Sure. I'm trying to think so. Yeah, there are lots of different sorts of red flags, but they're like at different levels.

We have a grant programme, for example. And the red flag on a grantee is going to be different than the red flag on a founder we work with. One thing that comes to mind is something around not having the capacity to work with other people. And I wouldn't call it like a red flag per se so much as okay, this is going to be really challenging. And if that person is a teenager, to me, that's just like a developmental milestone that needs to be massaged and met. I am very happy to work with those people on “Hey, you know what this other person is really curious about the types of things you're doing, maybe you two should work together and try this out a little bit”. Versus when it's more–we're looking at riding on a 500k check into a company, and it's a solo founder who's gripping the reins so hard that they can't have anyone else contribute to what they're doing like… that, for us is gonna be like, and we're always really clear with their feedback, we would tell someone like that, we would really need to see at least a co-founder or a team here with you. Because what we've seen with people who are like solo for too long, is that there's usually a reason for that. And it's hard to push something along when you're like an army of one. You need more people. So that's one of the red flags that comes to mind.

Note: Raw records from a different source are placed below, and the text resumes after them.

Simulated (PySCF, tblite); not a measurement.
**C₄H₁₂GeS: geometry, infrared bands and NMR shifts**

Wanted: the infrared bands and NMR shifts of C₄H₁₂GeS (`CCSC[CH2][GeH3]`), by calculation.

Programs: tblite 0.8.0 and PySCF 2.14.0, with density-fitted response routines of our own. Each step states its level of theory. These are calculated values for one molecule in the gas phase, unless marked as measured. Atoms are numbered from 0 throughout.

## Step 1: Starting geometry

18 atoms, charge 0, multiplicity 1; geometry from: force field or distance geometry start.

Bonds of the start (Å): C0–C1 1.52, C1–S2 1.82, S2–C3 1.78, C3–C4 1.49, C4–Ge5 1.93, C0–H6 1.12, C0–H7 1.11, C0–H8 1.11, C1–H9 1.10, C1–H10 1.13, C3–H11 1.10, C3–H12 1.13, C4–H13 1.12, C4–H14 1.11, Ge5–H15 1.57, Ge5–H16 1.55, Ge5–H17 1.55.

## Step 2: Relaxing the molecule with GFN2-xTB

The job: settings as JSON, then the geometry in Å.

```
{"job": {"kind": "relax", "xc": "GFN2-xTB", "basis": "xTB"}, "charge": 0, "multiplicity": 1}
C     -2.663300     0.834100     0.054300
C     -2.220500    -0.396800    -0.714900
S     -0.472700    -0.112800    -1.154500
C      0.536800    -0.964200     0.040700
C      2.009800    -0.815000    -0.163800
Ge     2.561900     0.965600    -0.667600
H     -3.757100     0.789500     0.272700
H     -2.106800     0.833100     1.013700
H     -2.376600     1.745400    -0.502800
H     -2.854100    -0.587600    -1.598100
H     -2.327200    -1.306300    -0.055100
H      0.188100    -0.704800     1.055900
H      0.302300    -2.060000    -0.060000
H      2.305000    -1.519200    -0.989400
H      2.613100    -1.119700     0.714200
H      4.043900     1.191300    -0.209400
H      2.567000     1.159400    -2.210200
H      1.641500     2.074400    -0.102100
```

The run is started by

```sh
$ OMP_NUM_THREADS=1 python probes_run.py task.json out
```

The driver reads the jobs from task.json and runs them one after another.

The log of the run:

I’m trying to think if there's any other one, especially as we're in the topic of young people. The red flag that I see for young people today is that they get very caught up – and understandably so – in to a rat race of “I need to look good for this other thing, whether it's I need to look good to get school, I need to look good to get into this college, I need to look good for whatever”. And what you end up seeing is a lot of the same for a lot of these young people. Like, when we had our application for our camp, one of our questions was tell me about something you'd like to do for fun. And this was not like a gotcha question. This was not like [ ]  where we want them to tell us about how amazing they are,we were watching for fun. And that's how a lot of the applicants answered the question. It was like, “Oh, I had so much fun doing this project for this other really prestigious thing”. And I was like – what I was looking for in that question was like genuine nature. And I had one woman who answered that question… we had a bunch of other questions that were more like “tell us what you're irrationally passionate about. Tell us where you're like a super geek. So like they had many opportunities to showcase that. Yeah, exactly. And then this one young woman in the what she liked to do for fun, she wrote, I love to cook Lebanese food with my grandma. And I was like – she is exactly who I'm looking for.

And so I think there's a lot of young people who are getting caught up in mimetic rivalry with their peers. And again, it's totally normal and a human thing to do. But I think they're gonna come until a quarter-life 20s life crisis, where they're gonna say, “Wait, why did I do all those things? Like, when usually… why did I abandon the things that I really cared about, to like, look good on some checkboxes”?”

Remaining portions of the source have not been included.